Here Klein’s relation to the shipment, apart from his bill of lading undertaking, was too slight to make him an initial carrier as to this shipment. Such cases as John Lysaght, Ltd. v. Lehigh Valley R. R. Co., S.D.N.Y.1918, 254 F. 351, aff’d., after trial, sub nom. Lehigh Valley R. R. Co. v. John Lysaght, Ltd., 2nd Cir. 1921, 271 F. 906, which dealt with the resumption of carrier status after an interval during which the carrier was considered a warehouseman because it had no terminal delivery orders, involve transportation duties the performance of which is in abeyance or expectancy but which are the gist of the carrier’s general relation to the shipper. That does not signify that one who is a warehouseman in the conventional sense becomes an initial carrier vis-a-vis the line-haul carrier he engages when he receives an order to ship and formally undertakes a transportation duty that he cannot lawfully perform himself and must wholly delegate to a “certificated” carrier. Were transportation by Klein involved, it would necessarily be under a “common arrangement” (Cf. United States v. Munson Steamship Line, 1931, 283 U.S. 43, 51 S.Ct. 360, 75 L.Ed. 830; General Accident Fire & Life Assur. Corp. v. Piazza, 1958, 4 N.Y.2d 659, 666-669, 176 N.Y.S.2d 976, 152 N.E.2d 236; see United States v. Mississippi Valley Barge Line Co., 8th Cir. 1960, 285 F.2d 381, 391-393) and subject to regulation (49 U.S.C.A. §§ 302(a), 303(b) (8)) and the certification requirement (49 U.S.C. A. § 306(a) (1)); without certification the advantage of the Act would not be available to Klein (Cf. Shirks Motor Express Corp. v. Forster Transfer & Rigging Co., 1957, 214 Md. 18, 133 A.2d 59) even though its burden could be imposed on him in the shipper’s favor. Wald-Green Food Corp. v. Acme Fast Freight, Inc., Mun.Ct.1951, 200 Misc. 679, 103 N.Y.S.2d 768, affd., App. Term 2nd Dept. 1951, 200 Misc. 687, 110 N.Y.S.2d 514.

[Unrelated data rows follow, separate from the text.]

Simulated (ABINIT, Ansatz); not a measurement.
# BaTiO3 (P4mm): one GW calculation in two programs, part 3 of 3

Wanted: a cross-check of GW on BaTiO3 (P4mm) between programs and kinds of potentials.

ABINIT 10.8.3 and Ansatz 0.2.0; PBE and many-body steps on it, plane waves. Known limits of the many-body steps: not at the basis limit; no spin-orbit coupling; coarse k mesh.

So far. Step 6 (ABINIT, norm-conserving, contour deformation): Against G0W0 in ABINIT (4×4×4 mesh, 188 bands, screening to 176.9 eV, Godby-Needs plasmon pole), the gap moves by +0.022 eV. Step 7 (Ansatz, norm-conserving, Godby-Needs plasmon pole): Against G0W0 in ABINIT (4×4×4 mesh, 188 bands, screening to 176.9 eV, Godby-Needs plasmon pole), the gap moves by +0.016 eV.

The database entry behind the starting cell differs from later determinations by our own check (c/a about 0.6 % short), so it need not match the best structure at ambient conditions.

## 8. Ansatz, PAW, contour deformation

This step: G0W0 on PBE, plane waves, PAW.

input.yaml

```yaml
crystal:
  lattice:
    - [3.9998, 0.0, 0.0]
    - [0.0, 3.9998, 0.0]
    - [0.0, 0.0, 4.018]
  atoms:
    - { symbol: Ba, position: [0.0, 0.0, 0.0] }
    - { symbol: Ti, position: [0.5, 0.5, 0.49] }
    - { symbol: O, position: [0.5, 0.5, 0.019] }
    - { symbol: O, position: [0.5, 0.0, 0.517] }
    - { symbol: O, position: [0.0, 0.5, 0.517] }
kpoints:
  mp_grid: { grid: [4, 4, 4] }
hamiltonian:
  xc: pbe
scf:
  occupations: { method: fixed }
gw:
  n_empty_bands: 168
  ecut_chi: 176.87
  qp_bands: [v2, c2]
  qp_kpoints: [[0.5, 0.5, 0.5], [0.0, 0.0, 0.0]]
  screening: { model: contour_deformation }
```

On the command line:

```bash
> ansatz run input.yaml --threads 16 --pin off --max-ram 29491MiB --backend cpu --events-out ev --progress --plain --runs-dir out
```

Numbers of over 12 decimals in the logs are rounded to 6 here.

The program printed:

Hence, it would not be determinative here that the earlier decision in this Court in Flanzbaum v. Klein rested on 49 U.S.C.A. § 20(11). Nevertheless it must be noted that the earlier decision, though notionally assignable to 49 U.S. C.A. § 20(11) if that subsection applied objectively, was not and did not have to be put on 49 U.S.C.A. § 20(11). The bill of lading rendered it unnecessary to be explicit, and the Court was, it would appear, consciously not explicit for the carrier liability had been unequivocally undertaken and it was found, and was undeniable, that M & M acted as agent for Klein whether Klein was an initial carrier under 49 U.S.C.A. § 20(11) or a non-consolidating forwarder undertaking a common carrier’s obligations and discharging them through M & M as his agent.

Certainly if, as has been found, M & M was at fault, it was, quite apart from statute, an indemnitor to Klein. But this path of inquiry is narrowed by the adjudication that as shipper Klein is barred of relief against M & M by the valid time limitation in the bills of lading to which Klein and M & M alike became related as issuing carriers by the very ambiguity of their dealings with the incompletely filled out document and their common use of it as embodying the terms of dealing for each of them as carrier. However cruelly misleading the language of M & M’s pleading, the evidence is that M & M adopted and used the bills of lading typed by Klein as its own; that appears on their faces in the Providence Bank’s “paid” stamp and M & M’s own identifying delivery numbers pencilled at their tops. And had M & M in fact issued other bills of lading, it is not possible that their existence would have aided plaintiff, for, whether issued to Klein as shipper or to plaintiff as shipper, the supposititious M & M bills of lading could only have served to afford M & M an adamant defense.

If it could be true that Klein’s right of indemnity apart from statute first accrued in 1955 when it lost the first case and only then became action*371able, although the judgment was not paid, it could be speculated that the right could have passed to plaintiff under its execution and might have become vindicate in such an action as this. But the obstacles to this approach are insuperable. The leave to sue granted by the Appellate Division, the form of the complaint are too explicitly limited to suit upon the claim believed to exist under 49 U.S.C.A. § 20(12). Moreover, the relevant conception of indemnification, apart from statute, is rooted in damage sustained and is not thought to extend to the imposition of a liability that is undischarged by payment. Dunn v. Uvalde Asphalt Paving Co., 1903, 175 N.Y. 214, 67 N.E. 439; Schubert v. August Schubert Wagon Co., 1928, 249 N.Y. 253, 257, 164 N.E. 42, 64 A.L.R. 293; Burris v. American Chicle Co., 2d Cir., 1941, 120 F.2d 218, 223. Cf. Matter of Valstrey Service Corp. v. Board of Elections, 1957, 2 N.Y.2d 413, 161 N.Y.S.2d 52, 141 N.E.2d 565.

It is therefore concluded that plaintiff may not recover in this action.1

. A voluntary petition in bankruptcy was filed by Klein, apparently, in 1957; there has been no discharge. Inferentially, the parties assume that the present chose in action, seized on execution in 1955, did not pass to the trustee in bankruptcy. 4 Collier, Bankruptcy 101-106, 1521 (14 ed. 1942).